Input Validation: Using filter_var() Over Regular Expressions

Just about the biggest time-sink on any project, is the amount of input validation that needs to be done. You _have_ to assume your visitor is a maniac serial killer , out to destroy your application. And you have to prevent it.

Thus starts our never-ending battle for user input validation. We can’t allow it all (think XSS or SQL Injection ), so we check every value presented to us. Correct e-mail formats, IP’s, integers, HTML-code, ….

For a long time, a generic E-mail validation Regular Expression looked like this.

$filter = "^[_a-z0-9-]+(.[_a-z0-9-]+)*@[a-z0-9-]+(.[a-z0-9-]+)*(.[a-z]{2,4})$";
if (!eregi($filter, $user_email)) {
	echo "Invalid e-mail address.";
}

But using PHP’s filter_var function, this can be made 100x easier!

if (!filter_var($user_email, FILTER_VALIDATE_EMAIL)) {
	echo "Invalid e-mail";
}

By passing the correct argument to the filter_var($input, $type); function, we can very quickly determine if the supplied input-variable is compliant with the input we asked, and require.

Some validation-types also allow you to pass in an extra “flag”. Similar to certain “settings” for the validation. It’s often easier to explain this in code, so here’s an example.

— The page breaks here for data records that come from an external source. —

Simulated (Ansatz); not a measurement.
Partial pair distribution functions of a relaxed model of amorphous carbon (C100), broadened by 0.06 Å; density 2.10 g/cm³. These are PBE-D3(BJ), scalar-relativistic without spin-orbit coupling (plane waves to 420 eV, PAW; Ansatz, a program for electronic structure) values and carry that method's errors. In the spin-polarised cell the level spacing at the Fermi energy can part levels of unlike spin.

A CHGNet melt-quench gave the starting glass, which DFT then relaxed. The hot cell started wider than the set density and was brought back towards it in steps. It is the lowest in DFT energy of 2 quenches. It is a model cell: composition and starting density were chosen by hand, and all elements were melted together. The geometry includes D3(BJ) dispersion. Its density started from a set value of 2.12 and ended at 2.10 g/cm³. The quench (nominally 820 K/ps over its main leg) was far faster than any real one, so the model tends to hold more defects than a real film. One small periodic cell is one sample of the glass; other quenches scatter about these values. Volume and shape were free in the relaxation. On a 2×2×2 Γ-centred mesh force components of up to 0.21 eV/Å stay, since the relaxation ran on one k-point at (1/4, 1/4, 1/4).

$user_url = "google.be";        // Requires input with 'http://'
if (!filter_var($user_url, FILTER_VALIDATE_URL, FILTER_FLAG_SCHEME_REQUIRED)) {
	echo "Invalid URL";
}

And there’s more. While there are quite a few FILTER_VALIDATE_* options, there are also FILTER_SANITIZE_* filters. These are ment to not only validate the input, but alter the input so it is compliant with the given filter.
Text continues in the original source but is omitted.